SDG Goal 2 – Zero Hunger

Communities Discriminated on Work and Descent (CDWD) are a global phenomenon that affects more than 260 million people who face caste-based discrimination and exclusion. They are often subjected to slavery, violence, poverty, and denial of basic rights. CDWD are largely invisible in the Sustainable Development Goals (SDGs) and their implementation. To achieve Sustainable Development Goal 1 of ending hunger and achieving food security, it is essential to address the specific needs and challenges of CDWD, who are among the most vulnerable and marginalized groups in terms of access to land, resources, markets, and social protection.

Extreme poverty and hunger are predominantly rural, with smallholder farmers and their families making up a very significant proportion of the poor and hungry.

Take the case of Nepal. The Himalayan country’s Constitution recognises the right to health as a fundamental right, of which nutritious food is a major element. Acknowledging the food deficiency existing in hill and mountain areas, the government also admits that the access of Dalit communities to land is very low. About half of the former Himalayan kingdom’s Dalits are landless, or at best, marginalised farmers owning less than 0.4 hectares of land. Their vulnerable economic and social status has not been compensated by any government policy.

Dalits have a history of being discriminated on the basis of the menial work that has been assigned to them through generations – mostly work considered as impure by the more powerful Hindu upper castes who have made virtue of such discrimination of the Dalits.
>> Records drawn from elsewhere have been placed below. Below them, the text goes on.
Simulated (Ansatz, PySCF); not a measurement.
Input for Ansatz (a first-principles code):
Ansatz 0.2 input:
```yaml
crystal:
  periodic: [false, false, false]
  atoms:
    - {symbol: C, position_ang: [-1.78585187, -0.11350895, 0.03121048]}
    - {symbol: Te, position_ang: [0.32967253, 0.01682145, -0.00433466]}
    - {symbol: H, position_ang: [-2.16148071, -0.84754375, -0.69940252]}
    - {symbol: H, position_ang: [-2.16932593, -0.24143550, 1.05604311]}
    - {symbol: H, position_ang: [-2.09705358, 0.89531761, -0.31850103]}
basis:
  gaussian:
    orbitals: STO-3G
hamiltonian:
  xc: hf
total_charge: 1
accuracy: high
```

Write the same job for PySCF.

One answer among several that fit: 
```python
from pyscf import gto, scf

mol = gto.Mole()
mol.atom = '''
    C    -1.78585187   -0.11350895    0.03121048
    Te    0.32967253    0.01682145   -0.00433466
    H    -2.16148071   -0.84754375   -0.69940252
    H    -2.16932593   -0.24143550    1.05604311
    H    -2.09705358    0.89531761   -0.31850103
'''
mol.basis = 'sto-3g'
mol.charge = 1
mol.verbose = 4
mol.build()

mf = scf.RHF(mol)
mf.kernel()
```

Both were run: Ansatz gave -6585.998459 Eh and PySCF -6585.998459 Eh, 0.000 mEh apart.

Beyond adequate calories intake, proper nutrition has other dimensions that deserve attention, including micronutrient availability and healthy diets. Inadequate micronutrient intake of mothers and infants can have long-term developmental impacts.

The prevalence of stunting is higher among children from India’s scheduled castes, as Dalits in India are referred to, according to a joint study by the Ashoka University’s Center for Economic Data and Analysis and the University of Heidelberg.